In 2006, warring factions signed an agreement which ushered in an unprecedented period of calm. The LRA retreated to neighboring Congo and the Ugandan army redeployed to border regions. For the first time in two decades, the people of northern Uganda enjoy basic levels of security.
In 2008, when these photos were taken, the Acholi people were cautiously optimistic. "We are now free to move whenever we want to," a young Acholi man says. "Everyone used to fear the night," he adds, noting the LRA's preference to attack after dark. With confidence in security on the rise, the formerly besieged town of Gulu bustles with life. Motorcycle taxis speed through crowded streets and nightclubs blast dated pop music into the wee hours.
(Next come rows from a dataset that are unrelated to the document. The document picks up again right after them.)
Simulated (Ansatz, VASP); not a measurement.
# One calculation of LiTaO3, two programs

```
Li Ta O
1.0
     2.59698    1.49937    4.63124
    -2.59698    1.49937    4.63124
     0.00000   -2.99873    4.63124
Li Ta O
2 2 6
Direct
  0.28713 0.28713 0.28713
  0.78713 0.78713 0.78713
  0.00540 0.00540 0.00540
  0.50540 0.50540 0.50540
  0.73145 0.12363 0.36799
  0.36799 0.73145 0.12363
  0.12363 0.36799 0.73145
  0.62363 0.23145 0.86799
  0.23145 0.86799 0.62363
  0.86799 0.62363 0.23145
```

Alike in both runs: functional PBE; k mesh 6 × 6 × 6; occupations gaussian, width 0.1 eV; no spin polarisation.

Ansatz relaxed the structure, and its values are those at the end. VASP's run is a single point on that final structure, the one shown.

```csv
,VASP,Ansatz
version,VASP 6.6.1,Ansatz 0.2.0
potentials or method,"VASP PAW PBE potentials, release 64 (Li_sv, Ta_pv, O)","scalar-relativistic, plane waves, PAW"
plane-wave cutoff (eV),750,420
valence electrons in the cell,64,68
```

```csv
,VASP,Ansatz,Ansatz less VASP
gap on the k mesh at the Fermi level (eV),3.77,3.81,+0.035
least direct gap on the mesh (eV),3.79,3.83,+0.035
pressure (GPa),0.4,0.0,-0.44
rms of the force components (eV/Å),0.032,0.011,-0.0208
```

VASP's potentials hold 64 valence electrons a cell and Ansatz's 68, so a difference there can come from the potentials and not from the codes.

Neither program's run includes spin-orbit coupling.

Despite these gains, the war's enduring consequences are overwhelming. Tales of personal suffering abound, often recounted in thinly veiled tones of trauma. Hundreds of thousands remain in displacement camps, fearful that LRA rebels might someday return. Alcoholism among men is rampant and commonly considered a byproduct of the war and its psychological impact. Women endure their wounds quietly, sequestered in homes and kitchens, often intimidated into silence. Poverty and underdevelopment define the landscape.
While many believe the conflict involving the LRA to be at a genuine end, others maintain that a new Acholi rebel movement is afoot. The legitimate political grievances that gave rise to historic waves of Acholi resistance movements, including the LRA, remain unresolved. The Acholi sub-region continues to endure unique underdevelopment and insufficient federal assistance from the central government in Kampala.
"We just do not get our fair share of the national cake," a young Acholi man laments. "Whenever people feel that they're being cheated, you are going to have problems." Uganda's fertile north produces much of the country's agricultural wealth. Despite this fact, the regional poverty and development indicators are among the lowest in the country.
While LRA involvement in northern Uganda may be thing of the past, a peaceful future for the region is far from secure. As long the Acholi suffer discrimination at the hands of the central government, resistance movements will persist.